Question: What has 2:19 got in common with an obscure 13th Century Mallorcan?

Answer: A love of language and a passion for cross-cultural mission.

If you thought the most notable person to come out of Mallorca was Rafael Nadal, then let me introduce you to two non-tennis playing Mallorcans.

Firstly, because this is 2:19 and Maura is one of our directors, a Mallorcan was Prime Minister of Spain on five separate occasions. He rejoiced in the excellent name of Antonio Maura (1853-1925).

OK, we’ll forgive you for not having heard of an obscure Spanish politician, but please note the next name well.

Ramond Lull (A.K.A. Ramon Llull & Ramond Lully) was born on Mallorca in 1232, shortly after the North African Moors had been driven out following a 300 year occupation. Many Moors still lived there as Lull grew up and he learned Arabic, Latin and his beloved Catalan.

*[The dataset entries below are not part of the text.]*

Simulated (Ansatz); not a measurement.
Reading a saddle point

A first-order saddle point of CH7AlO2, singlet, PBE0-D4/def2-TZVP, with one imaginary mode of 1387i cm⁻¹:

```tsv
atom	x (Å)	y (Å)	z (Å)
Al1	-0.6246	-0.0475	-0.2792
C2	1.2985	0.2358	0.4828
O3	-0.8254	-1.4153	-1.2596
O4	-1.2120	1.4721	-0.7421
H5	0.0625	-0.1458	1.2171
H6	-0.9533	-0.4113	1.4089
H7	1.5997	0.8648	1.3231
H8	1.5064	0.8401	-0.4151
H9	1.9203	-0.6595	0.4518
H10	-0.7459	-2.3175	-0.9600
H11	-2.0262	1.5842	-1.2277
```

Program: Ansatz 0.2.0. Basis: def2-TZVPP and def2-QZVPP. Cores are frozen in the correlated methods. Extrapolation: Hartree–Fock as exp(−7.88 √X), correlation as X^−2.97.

After a sudden conversion to Christ in 1263, when he saw a repeated vision of Christ hanging on the cross, he devoted his life to the service of God as a Fanciscan monk and became one of the greatest linguistic scholars and missionaries of the Middle Ages.

Lull strongly opposed the crusades and called for prayer, friendship, scholarship and engagement with Muslims to further the gospel, not military aggression. The only weapon that Christianity can rightly wield is prayer and love, he pleaded.[1] He studied widely in literature, linguistics and philosphy and was well aqainted with both Christian and Isalmic scholarship.

Lull was a tireless traveller as he lobbied princes, kings and popes in order to secure funds for language study and missionary training. In 1276 he persuaded the King of Mallorca to set up and fund a language school for Franciscan missionaries at Miramar! This at a time when few thought beyond their own circles and very few were interested in language study for the purposes of mission.

He was passionate that … there should be builded certain places where certain persons, devout and of lofty intelligence should study diverse languages to the end that they might preach the holy Gospel to all nations.[2]

His desire to take language study seriously in service of gospel mission was no flash in the pan – he served for more than 50 years and into his 80s writing, preaching, debating, urging and making many missionary journeys to North Africa.

Historian Stephen Neill notes that Lull saw three things as necessary for effective cross-cultural mission:[3]

  • Language study – not relying on Latin but learning the heart language of the people to whom he was ministering and encouraging linguistic study more generally.
  • Defence of the faith – Lull wrote much in the Christian apologetic style of the times, arguing with his Muslim friends that the doctrines of the Christian faith were both reasonable and compelling. He wasn’t ashamed of doctrines like the Incarnation and the Trinity but rejoiced to explain them to his sceptical Muslim friends.
  • Sacrificial life – Lull led by example and called all Christians, high and low, to follow him in living sacrificially for the sake of taking the gospel to unbelievers. He said; Missionaries will convert the world by preaching, but also through the shedding of tears and blood, and with great labour, and through a bitter death.

 

Legend has it that he died just such a death after rough handling while preaching Christ to Muslims Moors in Tunis in 1315. A sober reminder that Christian mission is always risky.

Through his life Lull had known both encouragements and setbacks but his constancy in his desire to communicate the gospel to those who needed it is the reason that Lull is celebrated today as a missionary pioneer and hero.

Lull first encountered ‘the religious other’ right in his own back yard, in Mallorca. While many considered these Muslim ‘foreigners’ to be a threat, Lull befriended them, spent time with them, took language seriously with them and communicated Christ to them, knowing several converts during his ministry.

Come to think of it, that’s a pretty fair description of what 2:19 is all about too! For Mallorca read UK towns and cities. For Latin and Arabic read English classes. For Moors read the nations in our own back yards.

For further reading why not get a copy of Samuel Zwemer’s Ramond Lull: First Missionary to the Moslems

 

[1] Jerzy Zdandowski, Saving Sinners, even Moslems (Cambridge: Cambridge Scholars Publishing, 2018), 198.

[2] E.A. Peers, A Life of Ramon Lull (London: Burns, Oats & Washbourne, 1927), 43.

[3] Stephen Neill, A History of Christian Missions (London: Penguin, 1986), 116-7.